Last night I was walking past the McDonald’s on 31st Street. I stopped in my tracks. The place was surrounded by a makeshift wood fence and the roof of the building was mostly gone. In the dark it looked like there had been a huge fire. Someone standing nearby saw me looking at it and said “Yeah, what the hell happened?” I said I had no idea, and he said it looked like the place burned down. Certainly that would have been written up in one of the hyperlocal Astoria news sites. No such mention of McDonald’s was found anywhere on the Intertubes.
I passed by again today and a passer by saw my interest in the mess. He said that the Department of Buildings had busted them for having too much exposure to fiberglass. I had never heard of that as being a problem but evidently it is. It can fuck with your breathing. I wonder if it’s always been that way at that location, and if lawsuits await. That location has been there a long time. Now they have to gut out and basically rebuild the whole fucking place — although it looks like the PLAYLAND part has been spared.
It reminded me of the anecdote a friend from CNN related: No McDonald’s location had ever closed. Some had been relocated on account of construction — the McDonald’s at the CNN Center was one such example — but none had ever officially closed. That story was true in 1997 but it did not remain so. I posted it to my web site and someone wrote to say that the first McDonald’s closure ever had occurred recently somewhere in North Carolina.
Yes, this matters.
I tweeted a bunch today. I called a woman who called me yesterday. She did not call back. The immediacy of things today seem to make a 24-hour response time the same as not happening at all.

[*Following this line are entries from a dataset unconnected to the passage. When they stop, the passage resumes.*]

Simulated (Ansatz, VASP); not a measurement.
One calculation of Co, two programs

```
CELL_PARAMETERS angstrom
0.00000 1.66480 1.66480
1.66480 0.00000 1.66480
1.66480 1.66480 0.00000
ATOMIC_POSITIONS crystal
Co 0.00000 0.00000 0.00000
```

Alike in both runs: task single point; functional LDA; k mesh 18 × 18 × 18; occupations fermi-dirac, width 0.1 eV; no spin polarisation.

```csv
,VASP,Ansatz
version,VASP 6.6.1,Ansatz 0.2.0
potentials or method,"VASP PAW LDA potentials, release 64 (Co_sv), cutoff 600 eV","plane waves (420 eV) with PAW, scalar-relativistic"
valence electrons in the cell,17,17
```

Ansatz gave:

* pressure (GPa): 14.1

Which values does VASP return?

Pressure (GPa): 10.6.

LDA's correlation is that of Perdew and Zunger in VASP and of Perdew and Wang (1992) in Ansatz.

Tomorrow could be the day I finally get my blogging shit in order. I want to close this .MOBI as a separate, semi-private site. I might just nuke it altogether. Taking .MOBI to a subcategory of Sorabji.COM would mean surcease of posting the confessional, too-revealing stuff, such as my cock size or pictures of blood flowing from my head. I don’t need the general Internet lapping that shit up. I have nothing to hide from the world but I also do not need controversy or unintended consequences.
On the other hand self-censoring myself on my own fucking web site is just completely against my instincts. If I could make the .MOBI category hidden from the searchies that would be aces but I don’t see how that is possible. Aah, there is probably a plugin for that. In fact I am sure there is. I think it’s called Advanced Category Exclusion. I’ll dick around with it.
Tonight a friend stops by for our ritual Degenerate Night. I can summarize my intriguing week of amazing conversation and anticipation. Or we can just talk football. I miss good conversation.
I took an Italian leather bag to a shop on Broadway. Holy crap she did a good job. The inner fabric was torn on both sides, and only getting worse. She yanked out the fabric and replaced it with a solid brown pattern… Kind of hard to explain, actually, but it’s really good work. I paid ~$275 for this bag years ago, and it is a damn fine bag, so I guess it was worth the $45 to get it fixed.
Damn, a woman I used to work with at Avon just walked past. She walked past yesterday at about this same time, maybe even the same minute. She was a horrible worker at Avon. I kicked all ass at that company. I remember the day I got hired as a “permanent” (what the fuck that means) employee. The manager could barely contain herself, saying over and over that “THIS IS A GOOD COMPANY. IT’S A GOOD COMPANY!”
To my way of thinking at the time any place that would give me a job was a “good” company. But that’s not what she meant. She meant that Avon was a company where the management does not screw you over or take advantage of you. If a salaried worker put in long hours they would be compensated somehow or other. I remember Donna — the best boss I ever had — giving me a couple of days off after I put in some epic 15-hour days. And another boss (who will remain unnamed because she was just about the worst boss I ever had) threw a surprise party for me to say thanks for doing something similar — putting in epic hours. I used to love doing that. Long, long hours. It’s the only thing I have in common with Travis Bickle.